Border Tensions Grow Between Armenia And Azerbaijan

A series of incidents on the border between Armenia and Azerbaijan has generated fears of renewed violence between the two countries. The escalating tensions have highlighted the fragility of last November’s Nagorno-Karabakh ceasefire agreement, which put an end to six brutal weeks of war that killed an estimated 6,000 people.

Earlier in May, Armenia said that Azerbaijani forces had advanced 3.5 kilometres into its territory, crossing the Armenian border at Lake Sev, which is shared between the Armenian region of Syunik and the Lachin District of Azerbaijan. The acting Prime Minister of Armenia, Nikol Pashinyan, called the move “an act of subversive infiltration.” Azerbaijan confirmed the advance, but denied that it constituted an infiltration of Armenian territory. Azerbaijan claimed that the troops had simply relocated to an area that had been inaccessible during the winter but is nevertheless in Azerbaijani territory.
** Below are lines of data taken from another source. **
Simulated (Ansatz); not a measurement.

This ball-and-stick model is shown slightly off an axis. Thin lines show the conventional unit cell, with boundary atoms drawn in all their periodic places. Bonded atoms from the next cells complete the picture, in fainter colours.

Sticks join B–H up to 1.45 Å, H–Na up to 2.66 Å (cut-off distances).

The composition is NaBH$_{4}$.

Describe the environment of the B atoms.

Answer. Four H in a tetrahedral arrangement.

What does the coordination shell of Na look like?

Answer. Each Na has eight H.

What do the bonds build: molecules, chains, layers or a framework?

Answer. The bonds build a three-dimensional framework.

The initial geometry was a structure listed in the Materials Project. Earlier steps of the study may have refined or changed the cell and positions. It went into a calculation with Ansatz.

The two countries have had no formal state border since both declared their independence after the fall of the Soviet Union, meaning that maps of border regions rely on Soviet-era demarcations, leaving ample room for dispute. Moscow has offered to mediate new demarcation talks between Armenia and Azerbaijan, according to Russian Foreign Minister Sergey Lavrov. Armenia has refused to consider such talks until the Azerbaijani forces are fully withdrawn from the area around Lake Sev.

Each country has also accused the other of opening fire in recent border shoot-outs. On May 26th, Azerbaijan’s Foreign Ministry said that Armenian troops had shot at Azerbaijani forces from positions across the border, and that their side did not return fire. The Armenian Defense Ministry claimed that an Armenian serviceman was killed when Azerbaijani troops opened fire on May 25th.

On May 27th, Azerbaijani forces captured six Armenian soldiers at the border of the Azerbaijani-held region of Kalbajar. Azerbaijan claimed that the group was attempting sabotage, planting landmines on supply roads used by the Azerbaijani military. Armenia claimed that the soldiers had been completing engineering work, and that they had not crossed the border before they were captured. The U.S. State Department has called for the soldiers’ release.

Last year, Armenia and Azerbaijan fought a bloody war over the disputed Nagorno-Karabakh region. Nagorno-Karabakh has an ethnic Armenian majority, and it had been under Armenian control since Armenia’s victory in the First Nagorno-Karabakh War, fought in the 1990s. With support from Turkey, Azerbaijan built up its military power for decades, and last September, another war broke out between Azerbaijan and Armenia. This time Azerbaijan triumphed, and the Russian-brokered ceasefire of November 9th, 2020 left Azerbaijan with a significant portion of Armenia’s former territory, including parts of Nagorno-Karabakh. Tensions in and around Nagorno-Karabakh and other disputed ethnic enclaves have remained high ever since. 2,000 Russian peacekeeping troops, deployed as a part of the ceasefire agreement, remain in the region.

In light of the recent incidents at the border, it is imperative that efforts are taken to avoid escalation moving forward. Emphasis must be placed on new demarcation talks to resolve the ongoing border crisis that threatens to fuel fresh outbreaks of violence.